Hi, i have 2 identical servers both with ubuntu and Xen to host virtual servers on.. and on the both dom0 i have drbd, nfs and heartbeat to get files replicated between them both.. And now to the problem Both the servers stops working sometimes and refuse to do anything, but i can still ping them both. but can't access any port like http, ssh, ftp. and i have checked syslog and kernel log but can not se anything that tells me that something went wrong. The both servers is have now the same problem and i can't write anything from the logs. Next weekend im gona go to the place where they are hosted (450 km from here). and it would be helpfull if i could get any hints about what the problem could be. i have a gut feeling that this has something about drbd/nfs to do becaus one time when i was moving 30-40 gb to it both died in the same way. Any tips are welcome.
I'd install munin on both servers ( http://www.howtoforge.com/server-monitoring-with-munin-and-monit-on-debian-lenny ). That should make it easier to track down where the problem comes from (e.g. full hard drive, not enough memory or swap, etc.).
Are you using a bridge with static IPs to the Virtual hosts or a bridge with DHCP assigned IPs? I had this problem on a CentOS 5.4 server with Xen when I was using DHCP assigned IPs. Switched to static (outside of my DHCP range, but still within the subnet) and everything started working fine.
Falko, ill try that Mosquito, all the virtual servers and xen host's have static ip address Saw something strange today on the servers.. tried to access ssh but it dosen't answer anyting.. not "No route to host" or "Refused". so the machine seems to be alive still.
This is the only strange thing i find in the server log. Can this be the reason that the server is always dieing?
I think i have found the problem. I installed the same version of Xen (3.3) on Ubuntu 9.10, same as the server and i get exacly the same problem as on the servers. the problem is that when the kernel is booting it just get black screen when it is starting/been online for a few hours. i can ping the server but nothing else. im using kernel: linux-image-2.6.24-16-xen_2.6.24-16.30zng1_i386 So im gona try to install Xen 4.0.0 with a newer kernel and se if that works
When they are down are you trying to access the server(s) by domain or by IP? If by domain it could be a DNS isue.

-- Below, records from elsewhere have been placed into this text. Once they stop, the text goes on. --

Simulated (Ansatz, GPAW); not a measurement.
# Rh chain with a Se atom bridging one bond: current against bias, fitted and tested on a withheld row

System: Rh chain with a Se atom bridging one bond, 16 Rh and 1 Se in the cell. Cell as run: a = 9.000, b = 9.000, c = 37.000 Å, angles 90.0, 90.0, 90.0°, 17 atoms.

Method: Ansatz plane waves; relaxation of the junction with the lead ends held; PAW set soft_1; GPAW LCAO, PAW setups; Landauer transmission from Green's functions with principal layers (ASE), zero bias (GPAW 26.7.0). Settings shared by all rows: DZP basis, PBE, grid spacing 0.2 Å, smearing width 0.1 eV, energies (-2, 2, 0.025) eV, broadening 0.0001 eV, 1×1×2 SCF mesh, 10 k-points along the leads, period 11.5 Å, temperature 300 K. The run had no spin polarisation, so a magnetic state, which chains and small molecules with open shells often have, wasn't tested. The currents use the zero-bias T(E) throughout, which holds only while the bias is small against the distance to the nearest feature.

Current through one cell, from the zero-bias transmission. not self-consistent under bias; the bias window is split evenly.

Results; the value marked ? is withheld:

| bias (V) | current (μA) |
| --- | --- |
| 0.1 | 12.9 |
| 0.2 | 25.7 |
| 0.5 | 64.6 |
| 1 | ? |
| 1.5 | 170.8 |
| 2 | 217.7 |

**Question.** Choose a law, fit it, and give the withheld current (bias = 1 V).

Now this night i got the same problems. both died almost at the same time. between 6-7 am. the second server died first and everyting was pointed to the first server. Yes i try to ssh directly to the ip and not to the dns
falko. i think you have right, it haves to be some crontab that is messed up when i gave it a hard think i realized that i have tryed to move everything to the servers 2 time Both times night between Thursday and friday And both servers died 06:00-07:00 And this has happend twice, so it needs to be cron. ill let you know when i have tryed that!
i have now stopped cron.daily and have created a script that creates 40 gb files of different size, and then i tar everything and untar it, then it starts over, so now i just need to wait and se what happends
I stopped everything in cron.daily, hourly, weekly and monthly and everything seemd to work ok. but this morning server 2 died. and then i looked on server 1 and found out that motd-update and vnstat vas in cron.d folder and stopped it on the server 1 and it has not died yet. So i started digging in the logs on server1 for information from the resent crash and found out these things. and after these things the logs dosent say anything untill manually reboot. it would be nice if someone had the time to look at the logs and se if you can se why it dies Kernel log: Messages log: Syslog:
And now it seems that server 1 is dead, when i try to ssh the xen virt server on server 1 it asks for the password but when type the password nothing happends and trying to ssh server 1 it dosent do anything, not timeout or something like that.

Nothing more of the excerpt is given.